Ignore the flim-flam, via a circuitous route a single marble has been taken at random from the original 300. It's 2 to 1 against it being a red marble.

Harder one.
In principle there can be any number of trains travelling between A and B, (and B and A), but start by thinking in terms of one train in either direction.

Suppose that the train from A to B passes on the hour and the train from B to A at twelve minutes past the hour. If 'our man' arrives at the split in the road at some random time, there will be a 48 minute window within which the next train will be the one from A to B, (12 min past the hour through to 60min past the hour, or 12.01 and 59.99 min past the hour if you're going to be pedantic) and a 12 minute window when the next train will be the one from B to A, (0 min to 12 min). The time interval for A is four times as long as the interval for B so it's four times more likely that the next train will be the A to B train.

Now suppose that there are two trains in either direction, the A to B ones on the hour and half hour, the B to A ones at 6 minutes and 36 minutes past the hour. Combining the windows, there will be a total of 48 minutes, (24+24), during which the next train will be from A to B, and 12 minutes, (6+6), when the next train will be from B to A. Again, that's 4 to 1 in favour of A.
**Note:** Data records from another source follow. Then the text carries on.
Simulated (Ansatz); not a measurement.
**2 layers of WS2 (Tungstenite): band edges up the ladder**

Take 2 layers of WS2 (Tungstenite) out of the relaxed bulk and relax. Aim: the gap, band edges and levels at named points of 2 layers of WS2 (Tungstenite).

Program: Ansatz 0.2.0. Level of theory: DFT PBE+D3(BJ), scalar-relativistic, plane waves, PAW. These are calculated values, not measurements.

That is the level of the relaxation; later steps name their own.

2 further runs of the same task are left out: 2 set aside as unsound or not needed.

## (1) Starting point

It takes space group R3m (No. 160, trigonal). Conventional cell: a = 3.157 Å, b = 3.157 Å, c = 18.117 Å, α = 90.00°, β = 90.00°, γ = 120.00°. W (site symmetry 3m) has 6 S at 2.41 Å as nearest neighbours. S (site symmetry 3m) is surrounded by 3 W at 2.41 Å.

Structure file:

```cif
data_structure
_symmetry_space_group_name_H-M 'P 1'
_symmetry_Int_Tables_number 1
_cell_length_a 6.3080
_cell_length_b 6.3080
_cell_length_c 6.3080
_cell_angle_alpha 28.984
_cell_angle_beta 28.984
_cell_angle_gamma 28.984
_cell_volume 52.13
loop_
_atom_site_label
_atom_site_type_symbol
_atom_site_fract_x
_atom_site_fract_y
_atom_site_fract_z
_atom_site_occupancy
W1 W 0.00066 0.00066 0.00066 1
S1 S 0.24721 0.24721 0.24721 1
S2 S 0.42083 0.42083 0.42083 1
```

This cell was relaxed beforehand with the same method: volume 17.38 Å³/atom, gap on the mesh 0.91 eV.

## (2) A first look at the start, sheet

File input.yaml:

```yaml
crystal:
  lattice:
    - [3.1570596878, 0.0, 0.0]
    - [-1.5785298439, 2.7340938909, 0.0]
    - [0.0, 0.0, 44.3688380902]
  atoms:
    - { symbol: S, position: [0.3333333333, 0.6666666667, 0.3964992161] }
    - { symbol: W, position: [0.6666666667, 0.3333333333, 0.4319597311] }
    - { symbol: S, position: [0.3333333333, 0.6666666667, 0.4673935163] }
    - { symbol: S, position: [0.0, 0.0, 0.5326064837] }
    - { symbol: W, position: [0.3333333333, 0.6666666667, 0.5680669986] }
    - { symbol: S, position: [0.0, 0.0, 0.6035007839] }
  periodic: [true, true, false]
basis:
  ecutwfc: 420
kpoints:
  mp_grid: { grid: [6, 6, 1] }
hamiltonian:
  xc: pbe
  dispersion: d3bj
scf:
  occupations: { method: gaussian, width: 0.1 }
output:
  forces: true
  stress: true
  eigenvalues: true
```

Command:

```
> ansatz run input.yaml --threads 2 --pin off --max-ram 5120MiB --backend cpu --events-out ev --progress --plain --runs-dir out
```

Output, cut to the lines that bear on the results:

We can do this for higher numbers of trains, though it does become somewhat impracticable after a while !
For three trains in either direction the timings for the A to B trains could be** on the hour, 20 minutes past and 40 minutes past, while the timings for the B to A trains could be at 4 minutes, 24 minutes and 44 minutes past the hour.

** The timings need not be exactly as stated, and the intervals need not be equal. So long as the 'windows' for the A to B trains add to 48 minutes it will always be 4 to 1 in favour of A to B.

stuff:

This is so because the majority of the B trains must pass while he is at work, and then the A trains start to roll in when he leaves work for his girlfriend.